Wednesday, June 08, 2005

dressed to kill

I'm not going to go there ... I'm not... OK, I already did but I'm not going again. I don't want to go back to feeling crappy and mean again. I want to be nice. I promise.

Maybe it's the outfit. I'm wearing a dress I thought I looked cute in 5 years ago. I put it on today out of laziness and when I got to work this morning I realized I was dressed like every other dumpy middle aged woman here. And I thought "If one person tells me I look cute in this dress who isn't a good looking man today then I know I look as washed-out, middle-aged, plain, low fashion-sense, Wal-Mart variety hausfrau as I feel. Before I hit the front door, an older middle-aged woman I work with calls out "cute dress" and I feel like ripping it off on the spot. This dress is making me homicidal. Much the same way that the wearing of light blue striped seersucker suits makes me want to choke the wearers.

Green plaid is rearranging my brain chemistry in some awful new way.

I'm even being mean to people I like today. I need to stop this mood right now before I start giving people fodder for one paragraph comments in my personnel report. Before I spoil my own day -- to hell with everyone else.

I'm stuck at work, what can I do to make myself be in a better mood? Help please. All I know to do is pray and have caffeine. And maybe some little chocolate donuts. Then I'll be too fat for this dress.

3 comments:

Mitchelina said...

Thanks Ethan. :-)

Chixulub said...

I don't know about the dress, you didn't put a picture up. But men aren't that observant, and especially of market trends.

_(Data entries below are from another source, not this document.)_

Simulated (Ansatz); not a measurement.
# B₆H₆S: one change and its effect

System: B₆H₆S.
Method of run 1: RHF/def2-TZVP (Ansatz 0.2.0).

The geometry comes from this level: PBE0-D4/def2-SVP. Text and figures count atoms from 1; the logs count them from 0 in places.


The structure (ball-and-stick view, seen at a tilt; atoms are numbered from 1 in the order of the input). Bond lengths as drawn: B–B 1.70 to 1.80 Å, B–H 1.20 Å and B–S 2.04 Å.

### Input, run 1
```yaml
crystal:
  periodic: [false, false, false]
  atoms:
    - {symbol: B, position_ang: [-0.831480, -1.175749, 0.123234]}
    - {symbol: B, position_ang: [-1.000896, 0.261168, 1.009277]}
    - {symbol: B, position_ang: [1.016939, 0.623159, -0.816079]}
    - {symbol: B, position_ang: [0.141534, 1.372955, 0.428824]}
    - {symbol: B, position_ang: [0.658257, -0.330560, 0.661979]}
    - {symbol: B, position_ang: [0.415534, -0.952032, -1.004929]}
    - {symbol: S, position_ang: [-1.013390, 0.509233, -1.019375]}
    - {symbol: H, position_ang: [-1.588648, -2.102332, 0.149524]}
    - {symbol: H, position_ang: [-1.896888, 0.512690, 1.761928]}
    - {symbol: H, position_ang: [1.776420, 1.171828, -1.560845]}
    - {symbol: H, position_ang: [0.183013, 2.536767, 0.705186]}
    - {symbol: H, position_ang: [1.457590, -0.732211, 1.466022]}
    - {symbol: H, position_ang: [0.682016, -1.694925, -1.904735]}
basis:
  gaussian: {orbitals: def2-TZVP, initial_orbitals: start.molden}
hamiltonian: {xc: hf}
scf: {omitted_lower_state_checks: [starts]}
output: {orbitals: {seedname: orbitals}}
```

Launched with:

What men do notice, often to the detriment of their marriages, is how their wife looks before makeup and clothes in the morning while she's hollering at recalcitrant kids who won't get ready for school, reminding their husbands of all the things that didn't get done, and so on. Then they go to work and notice a woman who's cool, calm and collected, put together in a dress & makeup, etc.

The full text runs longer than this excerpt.